Shall we call it great entertainment? Shall we call it an eye-opening look at life among the poor in the overcrowded slums of modern Mumbai? Slumdog Millionaire is both, and it is well worth seeing on either count. Director Danny Boyle has infused the tale of a street-kid who makes his way onto a game-show with extraordinary color, life, and energy, and he has structured the plot with an ingenuity that the young Orson Welles might have admired. The film's hero, an unlikely contestant on the Indian version of “Who Want to Be a Millionaire,” but the story has very little to do with the question—Will he win it all? The question is, How does he know the answers? And this device allows us to share in the grim and gritty experiences that have shaped our young hero's life.
Some have criticized director Danny Boyle for belittling the grinding poverty of the Mumbai slums by making it look pretty. Yet others have described the film and unduly grim. Is the film brutal? Yes. But certainly less so that the recent James Bond thriller, Quantum of Solace. The first fifteen minutes are rough sledding, but once we’ve become acquainted with the protagonist, his brother, and their young female friend, the film takes wing, setting a pace and following a course with more than enough twists and turns that keeps us on the edge of our seats until the final credits. And in any case, life among the poor and homeless in modern Mumbai is brutal. What we feel as the story unfolds (perhaps without thinking about it much), is how resilient and ingenious children can be. (And we are deluding ourselves if we imagine that we have removed ourselves once and for all from the cold hard realities of life on the edge. They’re right around the corner.)

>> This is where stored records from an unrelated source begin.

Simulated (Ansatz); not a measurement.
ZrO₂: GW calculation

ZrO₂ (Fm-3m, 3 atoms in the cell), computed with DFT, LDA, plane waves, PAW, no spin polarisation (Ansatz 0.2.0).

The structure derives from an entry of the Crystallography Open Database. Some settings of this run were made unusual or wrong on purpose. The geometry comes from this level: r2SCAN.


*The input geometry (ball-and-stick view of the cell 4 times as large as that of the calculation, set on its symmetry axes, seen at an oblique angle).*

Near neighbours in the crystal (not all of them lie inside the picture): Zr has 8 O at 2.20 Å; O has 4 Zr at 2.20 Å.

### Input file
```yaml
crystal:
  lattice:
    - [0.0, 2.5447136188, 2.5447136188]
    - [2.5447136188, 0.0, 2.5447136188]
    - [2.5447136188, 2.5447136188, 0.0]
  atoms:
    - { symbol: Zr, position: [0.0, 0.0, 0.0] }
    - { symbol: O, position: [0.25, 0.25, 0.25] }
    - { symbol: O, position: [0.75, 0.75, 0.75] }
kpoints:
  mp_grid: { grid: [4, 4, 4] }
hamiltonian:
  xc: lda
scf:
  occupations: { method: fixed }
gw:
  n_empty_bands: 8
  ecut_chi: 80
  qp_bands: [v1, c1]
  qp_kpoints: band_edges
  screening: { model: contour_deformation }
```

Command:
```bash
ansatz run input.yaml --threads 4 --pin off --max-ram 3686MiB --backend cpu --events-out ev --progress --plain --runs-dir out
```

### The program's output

Slumdog Millionaire may be said to be an amalgam of (and a tribute to) the cultural references contained within it—not only Who Wants to be a Millionaire but The Three Musketeers and the opera Orpheus and Euridice, which is being performed in one scene as the two brothers pickpocket the wealthy members of the audience from beneath the bleachers. Adventure and romance, in other words; it is part “Band of Brothers” and part “I've got to go back and get the girl.” The hurley-burley milieu has been compared with Charles Dickens' London, but it is not as rich and socially multi-faceted as all that. The main criticms that could be leveled against the film, I think, is not that it is too gritty, but that it is too sentimental. And that is hardly a criticism at all.